Azerbaijan and Israel – one a Muslim-majority country, the other an officially Jewish state – have enjoyed a bond over the decades in areas like politics, energy, defense and weaponry, information technology and agriculture.
“Good relations have been established both with governmental and non-governmental organizations, public structures and the media,” Ali Hasanov, a presidential aide for public and political issues, said according to the Azerbaijani-Israeli association AzIz on March 5. “We are very satisfied with the level of development of these relations.”
While state-to-state relations between Azerbaijan and Israel are relatively young, considering Azerbaijan became independent after the collapse of the Soviet Union in 1991, human ties between Azerbaijanis and Jews are as old as the hills. Human ties between the two countries include a small Jewish community in Azerbaijan that traces its roots over millennia, as well as a large community of Azerbaijani immigrants in Israel.
Azerbaijani officials at the highest levels attached a lot of importance to the history of Jewish people in Azerbaijan, as they try to promote multiculturalism and the dialogue between civilizations.

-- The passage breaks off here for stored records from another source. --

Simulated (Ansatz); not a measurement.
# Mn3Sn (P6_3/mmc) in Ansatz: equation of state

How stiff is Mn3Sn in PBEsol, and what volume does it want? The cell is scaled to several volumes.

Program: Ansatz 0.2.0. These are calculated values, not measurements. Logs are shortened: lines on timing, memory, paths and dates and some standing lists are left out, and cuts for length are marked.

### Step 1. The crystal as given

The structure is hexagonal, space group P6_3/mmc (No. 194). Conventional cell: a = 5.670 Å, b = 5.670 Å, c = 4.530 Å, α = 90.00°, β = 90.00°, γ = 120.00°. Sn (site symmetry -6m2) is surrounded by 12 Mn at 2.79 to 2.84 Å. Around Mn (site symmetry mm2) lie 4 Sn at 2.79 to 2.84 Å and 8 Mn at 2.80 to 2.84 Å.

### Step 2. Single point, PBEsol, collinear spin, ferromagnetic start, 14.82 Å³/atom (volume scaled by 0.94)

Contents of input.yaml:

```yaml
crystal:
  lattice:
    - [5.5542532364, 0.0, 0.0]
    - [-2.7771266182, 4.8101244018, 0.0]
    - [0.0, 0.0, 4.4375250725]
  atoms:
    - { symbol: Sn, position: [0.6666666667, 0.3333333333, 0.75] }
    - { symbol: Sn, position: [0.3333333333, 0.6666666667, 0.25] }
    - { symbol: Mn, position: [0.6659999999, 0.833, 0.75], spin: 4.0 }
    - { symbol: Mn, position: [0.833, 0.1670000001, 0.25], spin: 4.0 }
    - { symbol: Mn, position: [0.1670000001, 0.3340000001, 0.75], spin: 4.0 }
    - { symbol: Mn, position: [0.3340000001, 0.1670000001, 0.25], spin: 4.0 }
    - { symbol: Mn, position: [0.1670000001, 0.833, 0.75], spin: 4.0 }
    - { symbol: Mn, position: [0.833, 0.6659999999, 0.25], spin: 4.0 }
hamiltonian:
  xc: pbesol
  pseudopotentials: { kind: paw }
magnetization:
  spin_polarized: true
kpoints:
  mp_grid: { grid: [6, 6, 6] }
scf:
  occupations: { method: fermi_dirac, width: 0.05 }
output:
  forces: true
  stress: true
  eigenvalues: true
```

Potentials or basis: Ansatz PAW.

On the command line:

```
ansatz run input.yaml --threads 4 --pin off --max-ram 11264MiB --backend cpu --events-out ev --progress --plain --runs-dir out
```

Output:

“We have a 2,500 year old Jewish community in Azerbaijan, with both Sephardim and Ashkenazim. Jewish people have always been part of Azerbaijan’s society,” Azerbaijani ambassador to the U.S. Elin Suleymanov said in an interview with The Algemeiner.
Baku has embraced Israeli know-how and technology in the agricultural sector, especially as both countries are relatively small in size and must maximize the potential of any arable farmland. Israeli specialists have been working in Azerbaijan for several years in agriculture and the agro-industrial complex, where they have worked to develop these sectors of what is the South Caucasus region’s largest economy.
Israel buys approximately 40 percent of its oil from Azerbaijan to meet domestic demand, and Azerbaijan has shared its vast experience in the energy sector with Israeli oil and gas professionals, as they look to explore fields found within the Middle Eastern country, both on land and offshore.
“We actively cooperate in the area of defense industries. This cooperation has lasted for many years already,” President Ilham Aliyev said in 2016, when Israeli Prime Minister Benjamin Netanyahu paid a visit to Baku.
“To give you one figure to illustrate how broad this cooperation is, so far the contracts between Azerbaijani and Israeli companies with respect to purchasing of defense equipment are close to $5 billion. To be more precise, $4.85 billion,” Azerbaijani President Ilham Aliyev told Israeli and local reporters back then.
For his part, Netanyahu has described the ties between the two countries as, “something that we can show the world.”
Azerbaijan does not only maintain good relations with Israel but is also engaged in building a bridge between Israel and the Muslim world, according to Ali Hasanov, a presidential aide to Aliyev.
“We are trying to establish links between the Jewish state and the Arab world,” Hasanov said.
At the American Israel Public Affairs Committee (AIPAC) meeting held in Washington, D.C. on March 5, Ambassador Elin Suleymanov noted at an event titled “New Borders: Israel’s Strategy in the Caucasus and Central Asia,” that Azerbaijan’s strategic location naturally unites different cultures.
Reflecting on Azerbaijan’s history – it was first a democratic republic in 1918, before being taken over by the Soviet Union in April of 1920 – Suleymanov described Azerbaijan and the parliament formed in the early 20th century as, “an example of traditions of tolerance.”
Executive Vice-Chairman of the National Coalition Supporting Eurasian Jewry (NCSEJ) Mark B. Levin, Professor of Georgetown University Brenda Shaffer, and Director of the Central Asia-Caucasus Institute & Silk Road Studies Program Joint Center Svante E. Cornell all participated in the side panel at AIPAC. The group noted that Azerbaijan have avoided the extremism and radicalism seen in different parts of the world, despite the fact that about 20 percent of Azerbaijani territory is under occupation, by Armenia, and more than one million Azerbaijanis have become internally displaced.